Ethereum co-founder Vitalik Buterin and Ethereum Foundation AI lead Davide Crapis have proposed using zero-knowledge proofs to anonymise user interactions with AI models while preserving safeguards against abuse.
In a joint blog post, the pair outlined a system designed to allow users to fund AI API usage privately while ensuring providers are paid and protected from spam or malicious activity.
“We need a system where a user can deposit funds once and make thousands of API calls anonymously, securely, and efficiently,”
They wrote, adding that providers must be guaranteed payment while users’ requests remain unlinkable to their identity.
The proposal addresses a growing tension between privacy and enforcement as large language models handle sensitive data, with current models relying either on identity-based access requiring emails or credit cards, or traceable on-chain per-request payments.
Under the suggested framework, users would deposit funds such as USDC into a smart contract and use zero-knowledge proofs and rate-limit nullifiers to make multiple API calls without revealing identity, while providers verify that cumulative usage remains within prepaid limits.

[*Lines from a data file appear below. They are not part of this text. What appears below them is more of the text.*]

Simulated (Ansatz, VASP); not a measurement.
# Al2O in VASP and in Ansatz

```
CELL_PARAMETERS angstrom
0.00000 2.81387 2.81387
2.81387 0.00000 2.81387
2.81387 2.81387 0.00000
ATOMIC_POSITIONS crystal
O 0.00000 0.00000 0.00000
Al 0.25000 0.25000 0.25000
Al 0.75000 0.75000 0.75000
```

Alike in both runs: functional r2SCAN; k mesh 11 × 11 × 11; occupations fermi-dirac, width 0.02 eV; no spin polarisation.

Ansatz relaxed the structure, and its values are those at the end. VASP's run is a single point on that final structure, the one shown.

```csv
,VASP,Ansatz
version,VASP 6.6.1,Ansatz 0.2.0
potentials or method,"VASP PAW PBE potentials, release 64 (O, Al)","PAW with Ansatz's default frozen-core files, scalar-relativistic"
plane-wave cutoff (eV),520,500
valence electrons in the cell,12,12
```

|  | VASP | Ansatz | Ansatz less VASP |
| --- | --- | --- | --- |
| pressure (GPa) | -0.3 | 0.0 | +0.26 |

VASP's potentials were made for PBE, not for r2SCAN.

To deter abuse, the design includes a dual-staking mechanism in which double-spending attempts could forfeit a user’s deposit to claimants, while violations of terms of service would result in funds being burned and recorded on-chain for transparency.
“For example, a user might submit a prompt asking the model to generate instructions for building a weapon or to help them bypass security controls — requests that would violate many providers’ usage policies,”
Crapis and Buterin said, noting that while identities stay hidden, slashing events would remain publicly auditable.